Believe in Criticism, Believe in Yourself
In our latest blog "Criticize This!" we learned why at times negative feedback has such a strong effect on us. Hopefully you discovered something new about yourself (if not, may I suggest you reread the first part: "Criticize This!" ) and have been practicing paying attention to the way your react to criticism. I concluded the post by promising that next time we'll look at turning the "not so positive" client's or boss's feedback into an opportunity to grow as a designer.
Now of course there is obnoxious and unfair criticism. You have to keep in mind that not all clients worry about your self-esteem when telling you that they do not like your work. Today though, we are talking about constructive criticism, the one that can actually help you.
You're probably wondering how criticism could possibly help. But how on earth will you improve your work if everyone told you: "great job", or said nothing at all? Let's look at a few different ways of receiving negative feedback and using it to your advantage.
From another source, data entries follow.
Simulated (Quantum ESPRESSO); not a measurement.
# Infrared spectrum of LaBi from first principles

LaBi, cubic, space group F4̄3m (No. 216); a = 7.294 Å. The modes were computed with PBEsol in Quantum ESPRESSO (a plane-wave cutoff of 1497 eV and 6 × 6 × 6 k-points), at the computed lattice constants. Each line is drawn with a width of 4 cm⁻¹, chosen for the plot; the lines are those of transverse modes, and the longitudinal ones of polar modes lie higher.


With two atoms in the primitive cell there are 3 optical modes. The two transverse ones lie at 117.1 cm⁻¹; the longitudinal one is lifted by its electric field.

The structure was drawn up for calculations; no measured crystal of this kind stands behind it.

Anticipate: Your client's different background and experience will cause him/her to look at your design from a different perspective than yours and consequently interpret it differently as well. As smashing magazine's article "How to Respond effectively to Design Criticism" by Andrew Follett suggests: you have to anticipate disagreement from your customer and respond in a professional manner without letting it affect your ego. Do not take it personally. Consider it as a different approach to solve the problem.
Your work is you right? Well it doesn't have to be. Your work is your way of solving a problem. Someone else's work is their way to the solution. So there is you and there is your solution to the problem. If people do not agree with the answer you propose, it doesn't mean that they do not agree with you as a human being or that they do respect you less. I think that I can safely say that it is a struggle for all of us. But feedback, especially negative feedback doesn't have to drive our self-esteem into the negative. If we all learned to professionally accept criticism, we would be quicker to recognize why the client wants the design differently. After all, he knows his product and clientele better than you do.
Your critic is actually trying to help you. If you get criticism from your colleague, your client, your boss etc the initial reaction like we said in the first part, will most of the time be to get defensive. But in point two, we learned not to take it personally. To help you not take it personally, you have to understand that essentially your critic is trying to help you. They want you to see the issue from a different perspective. If they didn't believe you can deliver an even better solution, they wouldn't bother sharing their opinion and ideas with you. But because they are doing so, they believe you will take their opinion into consideration and rethink your design solution.
As you can see, criticism is much better perceived when we do not let it affect our ego. When received openly, without defensiveness, negative feedback can be used to help us grow and come up with better solutions, designs, projects, ideas etc.
To summarize, do like in martial arts: 'accept the attack' and then use your opponent's (critic's) momentum to return the attack, and by that we mean surprise him by becoming even better, 'wow' him or her with your new ideas.